2004-08-02 Thread Jérôme Duval
The report you linked to ran with Apache and Tomcat version 4.1.30. Don't
believe me?
3.2 Web Server Configuration

3.2.1 Apache /Tomcat
For this test KeyLabs used Apache 2 and Tomcat 4.1.24. The Apache web server
was configured with
the Coyote connector. During the test all request were directed to the
Apache web server, which then
routed only the JSP requests to Tomcat. When the Apache server was compiled
SSL enabled, and the
worker mpm was specified. Tomcat used the Sun Java version 1.4.1_03.

In any case, I am just saying that the test results appear bogus to me,
because I would use only Tomcat as a web server (for both dynamic and static
content). That being said, SunONE might be better then Tomcat, but I don't
know because I haven't seen a reliable comparison and haven't tested them
myself.

Cheers!

-Original Message-
From: Vy Ho [mailto:[EMAIL PROTECTED] 
Sent: Monday, August 02, 2004 10:07 AM
To: Tomcat Users List
Subject: Re: SunONE versus Tomcat performance


I am sorry for not being clear enough.
The test did not run with both Apache and Tomcat, only Tomcat 5.0.  
Please understand that I do not try to create a flame war here.  This is
only a particular case, no scientific comparison, and no pointing out which
one is better overall.  Please download it yourself, and try with your
application if performance is something you want to find out.

Jérôme Duval wrote:

Why would you compare Apache and Tomcat vs. SunONE? Isn't there a lot 
of overhead in using the connector and all that? Seems to me a more 
logical test would be Tomcat vs SunONE and the most recent version of 
both, which Tomcat 4.1.30 is not. I smell bogus test results!

-Original Message-
From: V D [mailto:[EMAIL PROTECTED]
Sent: Saturday, July 31, 2004 11:24 PM
To: Tomcat Users List
Subject: Re: SunONE versus Tomcat performance


I used it for webservice before, and it is faster than Tomcat, but I 
wouldn't say that was 2 to 5 times for that particular case.  You can 
get it for free because it's bundled with the Application Server 
platform which is free.

Julian wrote:

  

Just downloaded it to give it a try. There's a trial version but 
nevertheless it costs only $75.



David Rees wrote:



David Wall wrote:

  

It is worth noting that Sun Java Web Server has better performance 
than Apache Tomcat; you can learn more about this from Sun Java Web 
Server vs.
Apache/Tomcat Benchmarks.

The link to the KeyLabs report is at 
http://www.keylabs.com/results/sun/SunONEFinalReport_Solaris.pdf

Why would SunONE be anywhere from 2 to 5 times faster than Tomcat?

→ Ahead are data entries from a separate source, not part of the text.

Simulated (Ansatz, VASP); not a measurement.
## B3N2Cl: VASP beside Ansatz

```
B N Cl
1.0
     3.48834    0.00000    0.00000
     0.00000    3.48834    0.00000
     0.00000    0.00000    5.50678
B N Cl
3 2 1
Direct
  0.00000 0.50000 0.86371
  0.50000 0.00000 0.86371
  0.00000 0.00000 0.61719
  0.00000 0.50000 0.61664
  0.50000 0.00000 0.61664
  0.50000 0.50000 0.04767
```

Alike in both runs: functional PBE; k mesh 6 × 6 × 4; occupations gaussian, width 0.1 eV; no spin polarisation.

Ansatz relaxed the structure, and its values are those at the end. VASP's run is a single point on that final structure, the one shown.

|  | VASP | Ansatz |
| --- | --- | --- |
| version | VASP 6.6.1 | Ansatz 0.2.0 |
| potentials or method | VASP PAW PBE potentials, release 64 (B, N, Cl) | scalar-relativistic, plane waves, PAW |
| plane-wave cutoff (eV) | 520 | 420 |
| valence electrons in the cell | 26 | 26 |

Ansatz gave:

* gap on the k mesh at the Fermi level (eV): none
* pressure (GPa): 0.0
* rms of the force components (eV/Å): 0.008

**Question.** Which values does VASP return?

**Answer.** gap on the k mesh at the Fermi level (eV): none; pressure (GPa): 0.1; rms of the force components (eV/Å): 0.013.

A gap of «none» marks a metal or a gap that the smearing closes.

They also suggest that Tomcat would start to show errors when 
loading 200 users at a time, whereas SunONE could handle up to 500 
users without any errors.



It's hard to say why the Apache/Tomcat combination would not perform 
as well as SunONE (which I am not familar with), but without more 
details of the Apache/Tomcat configuration it's too difficult to say.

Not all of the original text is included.